The Arab analyst said that Washington had always sought to undermine Iraq when it was close to attaining certain points of political and economic breakthrough.
Matar highlighted that the tensions came shortly after the Abdul-Mahdi government reopened the country's Al-Qa'im crossing with Syria and accused Israel of orchestrating a string of recent drone strikes on Iraqi popular mobilization forces.
Abdul-Mahdi had also entered talks with Beijing and Moscow in a bid to acquire air defenses against the attacks, he noted.
The US seeks to "get revenge" from Abdul-Mahdi's government, he added.
Seyyed Reza Sadr-alhoseini, an Iranian Middle East analyst, also echoed Matar's analysis.

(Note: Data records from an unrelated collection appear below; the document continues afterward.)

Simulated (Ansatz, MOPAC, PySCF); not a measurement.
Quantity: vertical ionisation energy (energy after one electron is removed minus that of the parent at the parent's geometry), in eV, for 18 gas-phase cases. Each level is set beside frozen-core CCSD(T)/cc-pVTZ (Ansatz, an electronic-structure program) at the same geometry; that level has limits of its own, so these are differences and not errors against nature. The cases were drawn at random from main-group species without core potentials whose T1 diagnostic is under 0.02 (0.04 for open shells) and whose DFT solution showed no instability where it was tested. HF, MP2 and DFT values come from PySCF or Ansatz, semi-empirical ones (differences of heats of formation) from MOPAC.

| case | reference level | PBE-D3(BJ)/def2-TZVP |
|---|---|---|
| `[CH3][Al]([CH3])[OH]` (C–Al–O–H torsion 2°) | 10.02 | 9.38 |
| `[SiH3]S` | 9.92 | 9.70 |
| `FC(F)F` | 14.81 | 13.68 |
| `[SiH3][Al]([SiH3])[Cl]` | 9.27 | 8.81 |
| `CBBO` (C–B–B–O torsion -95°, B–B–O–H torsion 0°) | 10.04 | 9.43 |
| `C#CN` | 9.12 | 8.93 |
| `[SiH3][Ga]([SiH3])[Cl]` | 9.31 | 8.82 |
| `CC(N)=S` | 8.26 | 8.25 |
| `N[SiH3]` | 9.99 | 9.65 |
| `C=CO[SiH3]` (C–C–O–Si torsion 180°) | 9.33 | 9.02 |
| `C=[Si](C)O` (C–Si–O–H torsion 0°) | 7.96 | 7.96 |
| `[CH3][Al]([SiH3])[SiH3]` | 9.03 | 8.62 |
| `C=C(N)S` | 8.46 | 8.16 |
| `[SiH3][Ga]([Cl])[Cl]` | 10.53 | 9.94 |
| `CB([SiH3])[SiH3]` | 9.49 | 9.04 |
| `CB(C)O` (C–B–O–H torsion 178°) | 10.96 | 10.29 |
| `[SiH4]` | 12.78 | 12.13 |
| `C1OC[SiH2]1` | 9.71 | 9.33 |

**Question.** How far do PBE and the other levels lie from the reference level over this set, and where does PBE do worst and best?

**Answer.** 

"The American's thought that Baghdad would be more cooperative with them. However, the policies of Abdul-Mahdi, the Iraqi parliament and its president did not allow Washington to achieve its goals," he said.
Hossien Sheikholeslam, another political analyst, highlighted that Iraq's current troubles are largely rooted in the "corrupt system set up by the Americans in the country following the overthrow of Saddam".
Sheikholeslam added that current tensions in the country were a product of American plans seeking to weaken "the Resistance", an alliance that has gradually formed in the region in a bid to counter foreign-backed intervention in the Middle East.